Some of the blowback Roderick received to his thread might be described as “context collapse,” which one scholarly online encyclopedia defines as “the phenomenon in digital communication where distinct social spheres or contexts intersect, leading to challenges in managing audience expectations, privacy boundaries, and self-presentation.” While journalist and podcaster Kat Rosenfield readily described being a “pedant” as Roderick’s “shtick,” most Twitter users would not know this about his persona. Context collapsed as thousands of readers unfamiliar with his style encountered it for the first time in a story that could seem troubling without the requisite awareness of its author’s style of comedy.  

As for Roderick’s many self-acknowledgedly “racist, anti-Semitic, hurtful and slur-filled tweets,” he explained in his apology that he had thought he was being progressive through “taking the slurs of the oppressors and flipping them to mock racism, sexism, homophobia, and bigotry.” However, in his apology, he made clear that he now understood those tweets as inappropriate.  

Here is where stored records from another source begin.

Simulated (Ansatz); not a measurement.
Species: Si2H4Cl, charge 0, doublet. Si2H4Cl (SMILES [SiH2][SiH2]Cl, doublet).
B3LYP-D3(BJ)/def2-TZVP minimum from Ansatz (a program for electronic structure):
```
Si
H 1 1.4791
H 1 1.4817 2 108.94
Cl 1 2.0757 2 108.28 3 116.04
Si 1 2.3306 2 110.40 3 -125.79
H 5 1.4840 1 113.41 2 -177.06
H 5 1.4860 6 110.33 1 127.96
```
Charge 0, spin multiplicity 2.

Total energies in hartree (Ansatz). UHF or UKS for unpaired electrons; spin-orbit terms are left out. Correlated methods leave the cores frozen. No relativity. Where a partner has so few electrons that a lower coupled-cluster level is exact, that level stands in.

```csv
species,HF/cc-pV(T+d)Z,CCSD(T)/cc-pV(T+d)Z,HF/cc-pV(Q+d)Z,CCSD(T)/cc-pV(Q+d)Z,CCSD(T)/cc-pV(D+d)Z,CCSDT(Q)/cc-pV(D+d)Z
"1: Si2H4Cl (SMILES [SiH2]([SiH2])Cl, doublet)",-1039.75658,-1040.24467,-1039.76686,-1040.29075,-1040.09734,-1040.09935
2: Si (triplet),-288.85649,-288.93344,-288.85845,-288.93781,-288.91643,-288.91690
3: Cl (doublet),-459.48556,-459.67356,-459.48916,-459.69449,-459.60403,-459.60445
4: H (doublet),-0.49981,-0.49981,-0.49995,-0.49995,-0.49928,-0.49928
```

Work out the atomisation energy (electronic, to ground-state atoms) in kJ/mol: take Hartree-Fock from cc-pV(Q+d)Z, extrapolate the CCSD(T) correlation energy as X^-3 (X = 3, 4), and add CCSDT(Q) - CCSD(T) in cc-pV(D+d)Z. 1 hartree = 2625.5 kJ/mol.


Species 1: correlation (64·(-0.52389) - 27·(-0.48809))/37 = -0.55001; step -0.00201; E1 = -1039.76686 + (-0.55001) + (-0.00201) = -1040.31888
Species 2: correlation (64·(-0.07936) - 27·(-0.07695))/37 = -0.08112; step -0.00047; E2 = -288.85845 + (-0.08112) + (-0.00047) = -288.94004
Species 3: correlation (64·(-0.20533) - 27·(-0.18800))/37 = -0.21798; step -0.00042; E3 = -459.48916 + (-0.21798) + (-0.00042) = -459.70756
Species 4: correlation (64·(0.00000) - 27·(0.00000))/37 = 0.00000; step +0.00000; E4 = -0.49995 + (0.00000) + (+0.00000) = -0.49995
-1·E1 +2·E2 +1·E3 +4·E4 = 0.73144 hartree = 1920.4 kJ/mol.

As pointed out by the hostesses of the popular culture criticism podcast Rehash, public apologies on social media often provoke negative reactions by default. When confronted with a situation like the “Bean Dad” hubbub, we’re challenged to ask, along with Maia, one of Rehash’s hostesses: “What do you owe the public?” Roderick’s reputation did not recover due to his apology, and “Bean Dad” became slang for bad and overly harsh parents online. Later in 2021, journalist and political consultant Liz Mair received backlash for alleging on Twitter that she burns her son’s Pokémon cards to punish his bad behaviour, quickly earning herself the moniker “Bean Dad 2.” The effectiveness of Roderick’s apology was nil, and the question remains: should he have taken a break from social media, as he promised to do in his apology anyway, without hopelessly apologizing in a way that could seem like groveling? By not opening a can of beans for his daughter, Bean Dad opened a can of worms for social media critics.